Nye: Well, there are trees.

Maher: Trees? (laughs)

Nye: Within a few hours drive of here that are older than 6,800 years: the bristlecone pine.

Now like I said, that's the kind of mistake it's very easy to make when you're on the spot, not working from notes, and engaging in repartee with one of the snarkiest people on television. But it's a mistake nonetheless, and given that we're talking about arguing with argumentative Creationists here, it might well be a mistake that gets used to discredit Nye's message.
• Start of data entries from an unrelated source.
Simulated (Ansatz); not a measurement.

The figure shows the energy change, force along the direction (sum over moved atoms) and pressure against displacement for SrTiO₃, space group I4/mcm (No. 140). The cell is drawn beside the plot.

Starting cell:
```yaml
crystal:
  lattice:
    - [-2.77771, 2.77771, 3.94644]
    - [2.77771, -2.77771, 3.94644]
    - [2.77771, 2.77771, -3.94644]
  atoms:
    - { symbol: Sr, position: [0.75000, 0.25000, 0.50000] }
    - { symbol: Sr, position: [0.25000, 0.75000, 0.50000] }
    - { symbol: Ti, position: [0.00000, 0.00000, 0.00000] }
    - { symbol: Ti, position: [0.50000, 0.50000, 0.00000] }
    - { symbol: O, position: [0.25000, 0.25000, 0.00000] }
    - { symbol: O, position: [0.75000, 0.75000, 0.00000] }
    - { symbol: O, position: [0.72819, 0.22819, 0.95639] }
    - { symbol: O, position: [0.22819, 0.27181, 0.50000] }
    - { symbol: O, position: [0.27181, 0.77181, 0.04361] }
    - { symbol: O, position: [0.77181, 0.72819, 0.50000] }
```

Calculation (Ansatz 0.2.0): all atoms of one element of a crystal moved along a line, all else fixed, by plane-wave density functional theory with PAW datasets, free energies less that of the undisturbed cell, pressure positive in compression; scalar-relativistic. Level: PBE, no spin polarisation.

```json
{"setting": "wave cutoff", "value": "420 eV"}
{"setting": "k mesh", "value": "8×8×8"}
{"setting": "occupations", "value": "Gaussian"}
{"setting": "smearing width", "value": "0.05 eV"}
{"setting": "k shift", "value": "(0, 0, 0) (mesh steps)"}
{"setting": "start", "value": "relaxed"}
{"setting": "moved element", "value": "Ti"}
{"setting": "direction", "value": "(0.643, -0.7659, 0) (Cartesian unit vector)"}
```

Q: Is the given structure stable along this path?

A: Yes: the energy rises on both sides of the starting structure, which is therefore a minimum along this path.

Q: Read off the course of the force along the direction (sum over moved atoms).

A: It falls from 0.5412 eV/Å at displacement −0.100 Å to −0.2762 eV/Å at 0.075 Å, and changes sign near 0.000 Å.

So let's correct it: Nye was off by about 2,000 years on the age of the oldest known bristlecone pine tree. The tree generally known as "Methuselah," which grows in an undisclosed location on the upper slopes of the White Mountains in Inyo County, and which was until recently thought to be the world's oldest single-trunked tree, is 4,847 years old this year. That means it germinated as the Second Dynasty was just getting under way in Egypt, which means it's not an effective argument against the world being created in 4004 BC.

In 2013, a bristlecone pine even older than Methuselah was discovered, though perhaps it's more accurate to say it was discovered in a laboratory while growing in the White Mountains. In the late 1950s, Edmund Schulman, one of the founders of the science of dendrochronology, which essentially means "tree timekeeping," took a core sample of one of Methuselah's neighbors and stored it away. In 2012 botanist Tom Harlan finally counted the rings. The tree is still alive, and is now 5,064 years of age. That puts its germination at 3050 BC, which is a long time ago. Back then Stonehenge was a circular ditch, and writing had just been invented in living memory by the Sumerians. But that's still not old enough for a slam-dunk "told ya so" to the Biblical creationists.

The new holder of the "Oldest Known Bristlecone Pine" title is, by default, also the oldest known single-trunked tree. Why single-trunked? Because there are trees (and shrubs, too) that are far older than the unnamed champion bristlecone: it's just that they grow lots of trunks from their ancient root systems, the oldest of which might be only a few centuries old.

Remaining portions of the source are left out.